Memory Leak Caused by Using Go STL to Query DB
Problem Origin
Recently, a Go API service was found to have continuously increasing memory usage through regular monitoring. The memory usage rose from the initial 70MB to over 1GB until it ran out of memory and crashed. This clearly indicated a memory leak issue. Since memory leaks rarely occur in languages with built-in garbage collection, if there is one, it must be a significant problem. Therefore, the following detailed investigation process was carried out to accumulate experience for handling similar issues in the future.
Analysis and Investigation
Goroutine Leak
I had previously heard a famous saying: “Nine out of ten memory leaks in Go are due to goroutine leaks.” Is this really the case? Regular queries of runtime.NumGoroutine() can help us determine this, or if pprof is enabled online, we can visit /debug/pprof to see the number of goroutines. I used expvar to periodically expose the total number of goroutines and regularly collected the online data locally.
1 | // server.go |
The done channel is returned so that we can gracefully exit when shutting down the system. After some time of data collection and chart analysis, I found that it was not a goroutine leak. If it were, we could view the status of each goroutine online by visiting /debug/pprof/goroutine?debug=1 for further analysis. However, through the process of elimination, this was clearly not the cause of the issue.
Long-term Reference Holding
Now a new question naturally emerges: if the number of goroutines rises and then always manages to fall back, it means that non-resident goroutines can finish normally. We can rule out leaks caused by goroutines being blocked and unable to exit. But can we conclude that memory leaks are completely unrelated to goroutines? The answer is no, because we cannot be sure whether goroutines might cause some of our reference objects to be continuously held. During the Mark phase, these objects that are still being held certainly cannot be garbage collected. If they are being held for some reason and accompanied by new memory allocations, this is the second major culprit leading to continuous memory growth.
So, the problem has shifted to the memory allocation of objects or object groups. This could be a large slice that continuously adds elements while being referenced throughout the object’s lifecycle, or it could be an object holding pointers to other objects, like a linked list reference relationship. If this reference chain keeps growing, it will similarly cause memory leaks.

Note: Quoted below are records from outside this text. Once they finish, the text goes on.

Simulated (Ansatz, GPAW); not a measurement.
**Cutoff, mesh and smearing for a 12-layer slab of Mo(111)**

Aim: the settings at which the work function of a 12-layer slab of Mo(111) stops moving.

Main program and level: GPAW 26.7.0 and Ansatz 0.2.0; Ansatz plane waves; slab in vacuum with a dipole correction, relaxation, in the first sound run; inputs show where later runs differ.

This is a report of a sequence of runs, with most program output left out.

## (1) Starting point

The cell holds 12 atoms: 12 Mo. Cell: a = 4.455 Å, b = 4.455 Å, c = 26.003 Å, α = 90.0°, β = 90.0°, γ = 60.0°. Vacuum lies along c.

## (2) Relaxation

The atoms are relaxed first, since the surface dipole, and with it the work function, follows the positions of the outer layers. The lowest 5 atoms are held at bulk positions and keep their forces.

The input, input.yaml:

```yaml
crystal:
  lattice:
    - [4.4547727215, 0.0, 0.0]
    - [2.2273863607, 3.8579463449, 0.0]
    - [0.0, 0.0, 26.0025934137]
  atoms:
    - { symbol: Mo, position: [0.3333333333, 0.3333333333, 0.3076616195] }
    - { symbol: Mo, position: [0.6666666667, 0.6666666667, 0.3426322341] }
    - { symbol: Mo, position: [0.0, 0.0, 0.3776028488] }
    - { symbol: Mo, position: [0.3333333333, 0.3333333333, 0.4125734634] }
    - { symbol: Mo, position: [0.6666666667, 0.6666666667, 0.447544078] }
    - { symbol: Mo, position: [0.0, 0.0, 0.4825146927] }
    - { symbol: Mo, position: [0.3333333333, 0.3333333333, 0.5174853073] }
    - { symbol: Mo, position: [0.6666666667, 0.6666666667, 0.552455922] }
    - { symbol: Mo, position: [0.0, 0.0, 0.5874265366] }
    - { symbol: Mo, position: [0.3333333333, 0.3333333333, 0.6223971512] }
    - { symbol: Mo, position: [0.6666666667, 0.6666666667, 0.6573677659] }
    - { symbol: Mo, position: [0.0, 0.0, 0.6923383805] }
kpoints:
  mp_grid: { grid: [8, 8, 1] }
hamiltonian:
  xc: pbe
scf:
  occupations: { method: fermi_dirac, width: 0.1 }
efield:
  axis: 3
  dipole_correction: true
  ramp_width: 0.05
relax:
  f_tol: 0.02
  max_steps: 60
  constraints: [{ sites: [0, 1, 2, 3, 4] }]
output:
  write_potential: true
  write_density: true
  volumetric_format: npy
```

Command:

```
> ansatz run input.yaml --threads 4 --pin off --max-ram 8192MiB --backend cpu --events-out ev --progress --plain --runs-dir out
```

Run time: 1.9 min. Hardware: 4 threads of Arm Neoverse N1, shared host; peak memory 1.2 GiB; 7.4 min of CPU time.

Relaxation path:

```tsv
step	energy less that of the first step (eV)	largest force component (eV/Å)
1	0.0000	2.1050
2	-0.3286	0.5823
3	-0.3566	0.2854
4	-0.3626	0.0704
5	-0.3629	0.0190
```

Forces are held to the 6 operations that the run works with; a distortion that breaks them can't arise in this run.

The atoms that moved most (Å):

Using pprof to Sample and Analyze Heap Memory
By obtaining pprof heap profiles, we can directly generate snapshots of the current heap memory allocation online and persist them in the form of .pb.gz compressed packages for further offline analysis.
1 | go tool pprof http://[domain]/debug/pprof/heap |
Using the command line, we can persist the heap memory snapshot and various statistics locally for analysis, entering the pprof interactive command line. I directly captured two snapshots from the production environment at different times for analysis:
1 | File: binary |
1 | File: binary |
Using top, we can view the functions holding the most memory, sorted accordingly. By comparing the functions holding the most memory, I found that although myfuncA held a lot of memory, its memory usage remained unchanged between the two snapshots, while the total memory usage increased from 47MB to 96MB. Therefore, we can rule out myfuncA as the source of the leak. It’s worth noting that not all of the additional 50MB is due to memory leaks; DB query deserialization also requires significant memory allocation. According to Go runtime’s memory allocation strategy, GC does not immediately reclaim this memory, and even if it does, it won’t quickly return idle memory to the OS. This memory will still exist in the memory allocator’s multi-level memory pool for some time. Therefore, there are still some interfering factors hindering our analysis. By the way, regarding the reflect.unsafe_NewArray function, some people previously suspected it might cause memory leaks. In fact, whenever a JSON is deserialized into a slice, it uses this function to allocate memory. Its upper layer is reflect.MakeSlice, which can create a slice based on type information obtained through reflection, essentially a constructor for a generic slice.
Comparing Differences Between Two Snapshots
Simply visually inspecting the differences between the two snapshots still has a lot of interference. It might be clearer if we could use the first snapshot as a baseline and view the diff results with the second snapshot.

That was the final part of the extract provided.